A Nigerian journalist, Augustina Armstrong-Ogbonna, has been awarded the United Nations Foundation Gold Prize for Development and Humanitarian Reporting.
Armstrong-Ogbonna, a freelance journalist with Radio Nigeria (Radio One), won the Gold medal for her reportage on neglected coastal communities along the Lagos coastline that are bearing the drastic impact of sea rise as well as threats of displacement.
She was awarded the United Nations Foundation Gold Prize for print (including online media) and broadcast media (TV & Radio) for Development and Humanitarian Reporting.
The award/gold medal was presented to her by the Secretary General of the United Nations, Mr Ban Ki-Moon, on Monday in New York at the 20th United Nations Correspondents Association (UNCA) Annual Awards for the best print, broadcast (TV & Radio) and online, web-based media coverage of the United Nations, U.N. agencies and field operations.
The prize was awarded for her report on how climate change and rapid urbanisation are affecting coastal communities such as Okun Alfa, Otodo-Gbame in Lagos with extinction and eviction respectively.
According to the UNCA, “Augustina Armstrong-Ogbonna braves dangers to report on Nigeria’s coastal communities ravaged by conflict and degrading environment that affect development and human lives.”
With almost 10 years of experience as a multimedia and environmental journalist, Armstrong-Ogbonna has focused her reportage on neglected communities across Nigeria such as Okun Alfa and Otodo-Gbame in Eti-Osa Local Government Area, Sagbo Kodji Island and Makoko in Lagos State. Sagbo Kodji, for example, has never had power supply despite being located on an island that overlooks high rise of commercial Lagos Island as well as the Apapa sea port.
The report was picked online by a renewable energy company owned by two young Nigerians, whose company approached the community and provided solar power panels and battery to some homes and ventures on the island, thereby lighting up the community for the first time in over a century of its existence.

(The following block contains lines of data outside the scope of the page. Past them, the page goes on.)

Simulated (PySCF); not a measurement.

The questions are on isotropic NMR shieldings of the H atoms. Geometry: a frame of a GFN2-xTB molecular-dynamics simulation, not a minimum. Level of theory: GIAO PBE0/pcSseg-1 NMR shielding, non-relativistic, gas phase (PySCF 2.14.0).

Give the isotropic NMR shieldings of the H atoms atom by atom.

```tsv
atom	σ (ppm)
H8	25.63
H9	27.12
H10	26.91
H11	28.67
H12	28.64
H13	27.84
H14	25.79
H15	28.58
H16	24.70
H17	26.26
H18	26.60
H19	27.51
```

Reacting to the prize, Armstrong-Ogbonna said: “I am completely humbled by this recognition from the United Nations. It is a major encouragement for me to persist with impacting journalism that affects the common man and development of the environment. I am most obliged for this.”
Until recently, Tina produced and presented a weekly environmental programme on community development called Community Diary on Radio One 103.5 FM in Lagos. She has also produced content for REUTERS, CNN, German Information Center GIC and EnviroNews Nigeria.